Search code examples
regexlogstashlogstash-grok

Extract multiple instances of field data from a single log line into a multi-valued field


I am looking to extract multiple instances of the same field from a single log line. For example, suppose I had the following log record:

Recipients: alice@somedomain.com bob@someotherdomain.com carl@carlsplace.org

I don't know in advance how many email addresses will be listed.

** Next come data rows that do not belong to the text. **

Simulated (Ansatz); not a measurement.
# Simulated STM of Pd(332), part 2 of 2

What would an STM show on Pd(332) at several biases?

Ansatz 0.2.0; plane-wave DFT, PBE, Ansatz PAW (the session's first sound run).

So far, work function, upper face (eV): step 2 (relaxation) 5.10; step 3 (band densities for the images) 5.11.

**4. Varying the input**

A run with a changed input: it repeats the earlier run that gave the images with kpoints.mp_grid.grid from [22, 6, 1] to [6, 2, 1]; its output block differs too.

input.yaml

Related to this, in some earlier work, I processed log records that looked like this:

Step=12305, Step=11006, Step=11001, Step=11018, Step=12304, Step=11522, Step=11806

In that case, I took advantage of the kv{} filter, which automatically produced a nice, multi-valued field like this:

"Step": [
      "12305",
      "11006",
      "11001",
      "11018",
      "12304",
      "11522",
      "11806"
    ],

I would like to get the same kind of multi-valued field as my result, but cannot simply use kv again because the actual log lines are messier than my original example. The actual log lines are more like this:

Recipients: Unwanted_text alice@somedomain.com other junk bob@someotherdomain.com some.hostname.net 1 carl@carlsplace.org even-more

I would like a grok expression that would capture N-number of email addresses (%{EMAILADDRESS}), wherever they are in the log line, and put them into a multi-valued field. Can someone suggest how to do this?

Thanks,

Chris


Solution

  • input{
        beats{
            port => #specify_your_port_here
        }
    }
    
    filter{
        mutate{
            gsub => [
                "message","([a-zA-Z][a-zA-Z0-9_.+-=:]+@\b(?:[0-9A-Za-z][0-9A-Za-z-]{0,62})(?:\.(?:[0-9A-Za-z][0-9A-Za-z-]{0,62}))*(\.?|\b))","email=\1" 
            ]
        }
    
        kv{
            source => "message"
        }
    }
    
    output{
        elasticsearch{
            host => "localhost:9200"
            index => "manual"
            document_type => "log"
        }
    }
    

    I tested the above configuration file in which filebeat reads the input log from a file and sends it to logstash.

    Explanation:->

    1. I used gsub to replace all the occurrences of email-addresses in the input message with email= and the captured email address.

    2. The regex used here is nothing but the regex used for email address in grok, I just added a capture group in order to capture the email address.

    3. Then I used email address to extract the email addresses.

    Eg:->

    input message ->

    Recipients: Recipients: Unwanted_text alice@somedomain.com other junk bob@someotherdomain.com some.hostname.net 1 carl@carlsplace.org even-more

    gsub converts the input message to :->

    Recipients: Unwanted_text email=alice@somedomain.com other junk email=bob@someotherdomain.com some.hostname.net 1 email=carl@carlsplace.org even-more

    and then the kv filter creates an array 'email' which contains all the email addresses

    "email": [
        "alice@somedomain.com",
        "bob@someotherdomain.com",
        "carl@carlsplace.org"
    ]